Vivandière or Cantinière is a French name for women attached to military regiments as sutlers or canteen keepers. Their actual historic function of selling wine to the troops and working in canteens led to the adoption of the name 'cantinière' which came to supplant the original ‘vivandière' starting in 1793, but the use of both terms was common in French until the mid-19th century, and 'vivandière' remained the term of choice in non-French-speaking countries such as the USA/CSA, Spain, Italy, and Great Britain. Vivandières served in the French army up until the beginning of World War I, but the custom (and the name) spread to many other armies. Vivandières also served on both sides in the American Civil War, and in the armies of Spain, Italy, the German states, Switzerland, and various armies in South America, though little is known about the details in most of those cases as historians have not done extensive research on them.
The origins of vivandières are impossible to pin down with precision. Soldiers’ wives traveled with armies far back into history, and, in the years before 1700, armies often had more women and children than soldiers. By 1700, there was a clear category of women accompanying the French army, composed of soldiers’ legitimate wives who served as vivandières. Until the French Revolution, the legal right to sell food, drink, and sundries like tobacco, wig powder, writing paper and ink to the soldiers in any regiment belonged solely to eight soldiers known as vivandiers. This was typical of Europe in the period of the Old Regime, in that custom and law granted a monopoly to a small number of privileged persons.

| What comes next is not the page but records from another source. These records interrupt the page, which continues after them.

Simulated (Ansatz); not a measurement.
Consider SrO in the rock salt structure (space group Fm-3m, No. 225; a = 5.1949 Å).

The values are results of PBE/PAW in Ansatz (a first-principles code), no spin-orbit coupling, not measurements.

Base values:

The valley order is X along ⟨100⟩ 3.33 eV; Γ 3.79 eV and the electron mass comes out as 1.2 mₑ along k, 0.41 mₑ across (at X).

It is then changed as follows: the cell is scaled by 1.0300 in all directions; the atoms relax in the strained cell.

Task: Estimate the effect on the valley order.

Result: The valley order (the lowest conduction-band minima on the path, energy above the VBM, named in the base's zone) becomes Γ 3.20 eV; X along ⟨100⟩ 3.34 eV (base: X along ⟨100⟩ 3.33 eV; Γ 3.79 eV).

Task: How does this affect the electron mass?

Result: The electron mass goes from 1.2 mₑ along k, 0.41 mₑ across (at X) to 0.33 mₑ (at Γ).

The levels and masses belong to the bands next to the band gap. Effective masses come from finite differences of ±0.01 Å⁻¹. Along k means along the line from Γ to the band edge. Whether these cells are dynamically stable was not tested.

As servicing soldiers (vivandiers) were often too busy with their military duties to spend much time selling, their colonels granted them permission to marry. Their wives became de facto ‘vivandières’ (the female version of ‘vivandiers’). This private enterprise provisioning operation was needed because the logistical system seldom supplied the troops with food, drink, or other items beyond basic rations. If the troops could not get these things in camp, they would forage to get them outside, and the army feared that this would lead to desertions. Allowing vivandières to supplement army rations for a profit kept the troops in camp and thus lessened the chance of desertion.